The Liverpool based illustrator and animator, Rosa Kusabbi, undoubtedly delves into the modern experience of being a woman. Her thought-provoking risograph posters include diverse representation, bold colours, elements of Dadaism and punk subculture.
Via her mother, Kusabbi was submerged into the art world during childhood. Though she hadn’t had similar exposure herself, Kussabbi’s mother nurtured her daughter's creative ambitions.
This positivity shines through Kusabbi’s work as it celebrates the value of women exploring and having access to creative outlets. Her rebellious sentiment continually challenges women's societal “roles” and expectations, advocating for the United Nations Sustainable Development Goal for Gender Equality and Reduced Inequalities.

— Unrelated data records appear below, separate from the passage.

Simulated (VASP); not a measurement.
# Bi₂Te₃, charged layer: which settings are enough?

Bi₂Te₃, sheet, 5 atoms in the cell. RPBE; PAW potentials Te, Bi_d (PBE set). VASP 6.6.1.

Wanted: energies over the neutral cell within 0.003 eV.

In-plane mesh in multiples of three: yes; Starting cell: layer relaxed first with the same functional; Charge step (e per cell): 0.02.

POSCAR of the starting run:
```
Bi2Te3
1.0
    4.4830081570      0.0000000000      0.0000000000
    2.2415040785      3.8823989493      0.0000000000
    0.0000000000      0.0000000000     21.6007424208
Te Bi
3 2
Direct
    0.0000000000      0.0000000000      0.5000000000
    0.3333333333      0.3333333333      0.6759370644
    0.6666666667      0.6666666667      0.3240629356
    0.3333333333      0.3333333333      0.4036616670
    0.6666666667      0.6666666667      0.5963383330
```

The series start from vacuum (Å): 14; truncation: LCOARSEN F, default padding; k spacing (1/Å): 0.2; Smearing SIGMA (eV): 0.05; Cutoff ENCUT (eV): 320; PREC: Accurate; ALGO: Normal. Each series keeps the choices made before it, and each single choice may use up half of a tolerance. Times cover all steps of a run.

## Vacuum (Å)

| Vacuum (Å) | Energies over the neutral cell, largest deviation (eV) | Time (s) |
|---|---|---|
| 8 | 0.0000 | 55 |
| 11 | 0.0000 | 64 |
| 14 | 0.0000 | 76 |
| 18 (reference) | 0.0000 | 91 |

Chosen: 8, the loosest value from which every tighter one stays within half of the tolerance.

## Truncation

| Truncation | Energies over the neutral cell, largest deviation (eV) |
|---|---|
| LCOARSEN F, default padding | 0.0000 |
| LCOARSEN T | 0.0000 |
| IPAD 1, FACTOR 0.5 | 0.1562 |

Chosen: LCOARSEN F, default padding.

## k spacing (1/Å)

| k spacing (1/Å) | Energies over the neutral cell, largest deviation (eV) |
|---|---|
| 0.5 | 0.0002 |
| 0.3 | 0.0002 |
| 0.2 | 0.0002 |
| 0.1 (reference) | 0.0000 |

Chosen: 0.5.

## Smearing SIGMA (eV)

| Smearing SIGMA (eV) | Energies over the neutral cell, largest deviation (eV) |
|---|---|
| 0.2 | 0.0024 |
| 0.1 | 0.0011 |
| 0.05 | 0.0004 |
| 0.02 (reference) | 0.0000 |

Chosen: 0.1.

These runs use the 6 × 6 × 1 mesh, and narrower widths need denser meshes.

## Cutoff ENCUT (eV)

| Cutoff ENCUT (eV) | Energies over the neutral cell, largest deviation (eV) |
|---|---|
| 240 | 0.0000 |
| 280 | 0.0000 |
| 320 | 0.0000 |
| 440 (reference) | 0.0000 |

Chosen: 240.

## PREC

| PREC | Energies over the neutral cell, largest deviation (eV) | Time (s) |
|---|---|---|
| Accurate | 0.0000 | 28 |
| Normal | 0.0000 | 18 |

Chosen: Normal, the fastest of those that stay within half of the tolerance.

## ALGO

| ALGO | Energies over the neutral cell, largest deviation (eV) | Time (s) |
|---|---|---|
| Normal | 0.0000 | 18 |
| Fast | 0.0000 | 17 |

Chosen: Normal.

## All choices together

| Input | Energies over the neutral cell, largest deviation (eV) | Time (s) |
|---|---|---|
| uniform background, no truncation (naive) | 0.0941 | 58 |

Always alluding to profound issues, Kusabbi’s style is antagonistically vibrant and spirited. She allows contrasting themes to compliment each other, subtly synthesizing components of satire throughout her work.
Kusabbi’s involvement as a Queercore Artist in the UK’s longest running LGBTQIA+ Arts and Culture Festival, Homotopia, showcases the humorous or Dadaist dialogue central to her work.
She created the Hate Has No Place in Liverpool banner denoting “Here and Queer” in response to violence against the LGBTQIA+ community in Liverpool. According to Vice, Liverpool’s Merseyside Police reported that in 2020-2021 hate crime reports climbed to 834, whereas in 2014-2015 the number was as low as 64. Unfortunately, and ironically, the banner was only displayed for less than two days before being ripped down in an act of hatred.
Always optimistic, she expressed in an interview with Sevenstore that “finding joy and togetherness in the adversity that we may face as queer people is so important. By doing this in my work I hope to make a positive impact: queer joy is a protest.”
All of her posters share this ingredient of championing anti-discrimination.
Granted that posters have been used for protesting throughout history, her lively colours and the characters she depicts have suitable political impact. She portrays people with all attributes (race, size, culture, hairiness—to name a few) in attempts to promote inclusivity.
One particular collaboration that stood out was a piece she made for Shado Mag around body hair, a physical feature given to many of her illustrated personas. This collaboration, referencing writer Nicole Jashapara’s article “Januhairy: embracing hairiness and its histories,” was instigated to open up the discussion on body hair removal, beauty standards, grooming and the ideals of “femininity.”
Continuing her artistic renditions of female empowerment, Kusabbi was asked to create stickers for Instagram for International Women's Day. She created an image of a mother, or as she clarified in an interview with People of Print: “a sort of anti-mother—a cool one, with the hairy legs and tattoos and things like that—just not how mums are usually portrayed.”
She explains that she felt that it was important to have representation of all aspects of womanhood. Kusabbi underlines that there should be no defined idea of “what a mother should look like” and depicts the character as defying societal expectations that are pressured upon mothers. Additionally, she highlights the critical role mothers play in changing the narrative; she continues to explain in the interview that “whatever values we have as women will pass on to our children as well.”
Rosa Kusabbi’s work is heavily inspired by 70s and 80s female punk bands, a voice that ignites female creativity and rebellion. Two of her short animations, Typical Girls and Too Many Creeps are based around the songs by The Slits (1979) and Bush Tetras (1983).
The lyrics to “Typical Girls” holds a double meaning; the listing of various ways in which women have been indoctrinated, and the satire component of just how absurd it can be. The animation is subliminally coursing with the message of female empowerment, and imploring women to consider detaching from patriarchal socializations.
“Too Many Creeps,” on the other hand, is direct in its message. It examines the mundane realism of the inherent sexualization that young girls and women alike have experienced. In the UK alone, the Office for National Statistics (ONS) reported that in September 2021, these sexual offences had increased by 12% from the previous year. As reported by the Neighbourhood Watch, 34% of these offences (harassment, being threatened or verbally abused) occurred in the streets.
The animation exhibits how women are constrained (down to their clothing) by these “creeps.” Kusabbi calls into question why these microaggressions have been normalized to the point that a song challenging these acts made 40 years prior is still pertinent today.
Rosa Kusabbi’s personality swirls throughout her own web design, and is a must to look at.